Senate Budget Joins the House on Irresponsible War Spending
There was a lot of discussion in the run-up to the release of the Senate budget about disputes within the Republican caucus over defense spending. The original budget proved to be responsible compared to the House budget on defense, and particularly on war spending, but it took a clear step back during the mark-up yesterday. Here’s how.
As we’ve already discussed, the House budget took an irresponsible stance on war spending by spending in FY 2016 $36 billion above the President’s requested $58 billion, essentially to provide backdoor sequester relief for defense. It provided further sequester relief for defense by cutting non-defense discretionary spending below sequester levels, which may prove difficult to sustain over a long period of time.

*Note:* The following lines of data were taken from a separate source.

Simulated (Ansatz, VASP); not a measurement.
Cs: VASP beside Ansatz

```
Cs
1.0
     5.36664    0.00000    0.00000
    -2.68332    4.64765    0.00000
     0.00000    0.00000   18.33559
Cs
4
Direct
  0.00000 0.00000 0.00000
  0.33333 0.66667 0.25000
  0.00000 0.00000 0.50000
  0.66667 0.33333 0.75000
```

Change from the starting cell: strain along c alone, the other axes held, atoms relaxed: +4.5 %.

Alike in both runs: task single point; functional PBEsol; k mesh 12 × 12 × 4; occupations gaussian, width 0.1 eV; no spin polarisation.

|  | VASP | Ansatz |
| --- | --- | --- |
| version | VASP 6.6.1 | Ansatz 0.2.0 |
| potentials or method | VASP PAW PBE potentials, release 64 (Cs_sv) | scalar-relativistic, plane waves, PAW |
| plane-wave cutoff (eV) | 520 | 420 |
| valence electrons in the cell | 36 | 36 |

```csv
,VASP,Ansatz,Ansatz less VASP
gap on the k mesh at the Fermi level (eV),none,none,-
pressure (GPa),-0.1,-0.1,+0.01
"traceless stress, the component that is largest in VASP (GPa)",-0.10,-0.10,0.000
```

The originally-released Senate budget took a more realistic and responsible approach on defense. For war spending, not only did it spend at the President’s request of $58 billion, but also it created a point of order, which could be overridden with 60 votes, against any bill that raises it above that amount. This enforcement was especially helpful considering that lawmakers spent $8 billion more than what the President requested in the CRomnibus last year.
But then came the mark-up, where an amendment passed to up the FY 2016 war spending level by $38 billion to exactly match the President's total defense request, providing a slightly larger slush fund than the House budget (while maintaining the point of order). It ostensibly pays for this increase by reducing the defense spending caps by $14 billion per year between 2022 and 2025, but it is not particularly credible to think that Congress would be unable to live with sequester-level spending in FY 2016 but could abide by below-sequester levels in years where no war spending is available.
For other defense spending, the Senate's budget is an improvement on the House budget as well. It adheres to sequester levels for the next ten years, and it also provides a deficit-neutral reserve fund to allow for changes in both defense and non-defense discretionary spending. In other words, it only allows sequester relief in the context of another Murray-Ryan-type agreement that fully offsets spending increases with other changes. This approach is more realistic that the House's reliance on sizeable future non-defense cuts.
The Senate budget's original take on defense was preferable to the House budget in both war spending and other defense spending. It prevented war spending from being turned into a defense slush fund and allowed for a process to lift the defense spending caps in a fiscally responsible and more realistic way. Ideally, lawmakers would strip the war spending slush fund in conference and use the Senate's deficit-neutral reserve fund for sequester relief in a join budget resolution.